How extensive the scope of the business pledge should be depends on many elements, all of which the legislator needs to consider. The first is limitations on the circle of persons entitled to grant a general pledge – should it consist of only companies or cover individuals also? For example, in the United States a general security right can be granted both by companies and individuals. Second is a limitation on the beneficiaries of a business pledge. In Belgium, only credit institutions were allowed to take a pledge over business, a limitation that was lifted by amendments to the law adopted in 2013 *33. Thirdly, one should consider whether the business pledge is the only possibility for having a non-possessory pledge over certain assets or other non-possessory pledges are available too. If so, what is their legal certainty? Fourthly, what is the ranking system under the relevant insolvency law, and how many preferential creditors does the insolvency law list?

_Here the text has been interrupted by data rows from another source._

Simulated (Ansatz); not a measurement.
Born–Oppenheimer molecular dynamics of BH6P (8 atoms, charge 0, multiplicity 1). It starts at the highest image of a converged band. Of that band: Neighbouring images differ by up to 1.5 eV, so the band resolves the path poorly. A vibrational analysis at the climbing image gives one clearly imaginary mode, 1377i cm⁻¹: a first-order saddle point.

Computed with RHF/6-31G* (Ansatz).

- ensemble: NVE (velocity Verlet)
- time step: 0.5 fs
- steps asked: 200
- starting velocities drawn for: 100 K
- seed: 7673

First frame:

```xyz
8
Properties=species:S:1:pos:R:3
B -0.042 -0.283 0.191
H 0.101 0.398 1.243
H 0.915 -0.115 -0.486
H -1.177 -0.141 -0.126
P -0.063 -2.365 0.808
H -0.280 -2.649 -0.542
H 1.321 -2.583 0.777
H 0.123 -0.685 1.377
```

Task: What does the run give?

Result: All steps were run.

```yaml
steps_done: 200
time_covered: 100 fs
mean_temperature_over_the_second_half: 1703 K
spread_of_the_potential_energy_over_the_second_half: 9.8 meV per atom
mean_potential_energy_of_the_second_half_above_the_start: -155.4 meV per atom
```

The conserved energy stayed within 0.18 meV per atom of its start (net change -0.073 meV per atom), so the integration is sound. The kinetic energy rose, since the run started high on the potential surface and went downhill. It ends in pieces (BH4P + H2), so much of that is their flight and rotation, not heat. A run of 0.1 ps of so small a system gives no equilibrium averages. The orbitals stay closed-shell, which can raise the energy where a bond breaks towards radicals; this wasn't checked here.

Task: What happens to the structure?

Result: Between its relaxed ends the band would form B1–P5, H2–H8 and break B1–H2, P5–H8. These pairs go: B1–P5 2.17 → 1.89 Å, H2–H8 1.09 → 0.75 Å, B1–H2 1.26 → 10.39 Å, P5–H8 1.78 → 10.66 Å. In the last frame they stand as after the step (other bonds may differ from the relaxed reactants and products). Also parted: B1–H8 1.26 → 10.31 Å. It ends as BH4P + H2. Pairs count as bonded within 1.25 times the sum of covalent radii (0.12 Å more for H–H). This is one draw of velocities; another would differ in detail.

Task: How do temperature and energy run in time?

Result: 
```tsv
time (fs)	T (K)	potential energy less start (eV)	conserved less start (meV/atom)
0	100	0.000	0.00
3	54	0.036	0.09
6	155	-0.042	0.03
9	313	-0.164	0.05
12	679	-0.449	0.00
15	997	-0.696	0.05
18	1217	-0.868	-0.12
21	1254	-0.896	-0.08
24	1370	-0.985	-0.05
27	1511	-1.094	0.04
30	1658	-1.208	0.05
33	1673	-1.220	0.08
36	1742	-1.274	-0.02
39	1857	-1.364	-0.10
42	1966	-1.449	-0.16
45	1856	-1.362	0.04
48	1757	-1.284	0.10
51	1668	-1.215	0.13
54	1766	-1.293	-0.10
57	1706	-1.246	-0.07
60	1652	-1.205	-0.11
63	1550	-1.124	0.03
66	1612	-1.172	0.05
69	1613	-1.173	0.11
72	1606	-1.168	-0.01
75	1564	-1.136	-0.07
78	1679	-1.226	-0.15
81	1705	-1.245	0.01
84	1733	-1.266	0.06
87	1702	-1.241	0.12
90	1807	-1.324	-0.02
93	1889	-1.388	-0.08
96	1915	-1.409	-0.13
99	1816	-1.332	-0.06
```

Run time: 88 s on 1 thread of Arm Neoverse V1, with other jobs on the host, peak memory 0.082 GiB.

The EBRD core principles for a secured-transactions law contain a suggestion that there should be a possibility of publicising the existence of any security right. In the case of non‑possessory security rights, this should be done via a public registry or notification system *34.
For what purpose is it necessary to publicise who has pledged something, what and when, and to whom? Publicity of any existing security right and information on retention of title is necessary from the perspective of creditors, bona fide buyers, bailiffs, and bankruptcy administrators. From the perspective of creditors, publicity mitigates the risk of debtors’ false wealth that could result in providing of unjustified credit – meaning that the debtor appears to possess many assets, while in reality most of them have been encumbered with security rights or sold to third parties, leaving the assets with minimal or no value *35. Registration and publicity of encumbrances and retentions of title also minimises the risk of priority and validity disputes (e.g., fraudulent security agreements fabricated right before bankruptcy is declared). It also helps bailiffs and bankruptcy administrators decide whether or not to acknowledge the validity of the security right *36. According to the Estonian Code of Enforcement Procedure, a bailiff shall take a claim of a security right holder into account upon distribution of revenue if the right of security is evident from a publicly reliable register or a contract on which the security right is based is authenticated by a notary *37. The same principle applies in the case of bankruptcy proceedings for which the Bankruptcy Act specifies that the validity of security rights entered in the land register, ship register; commercial-pledge register, or securities register is acknowledged without defence *38.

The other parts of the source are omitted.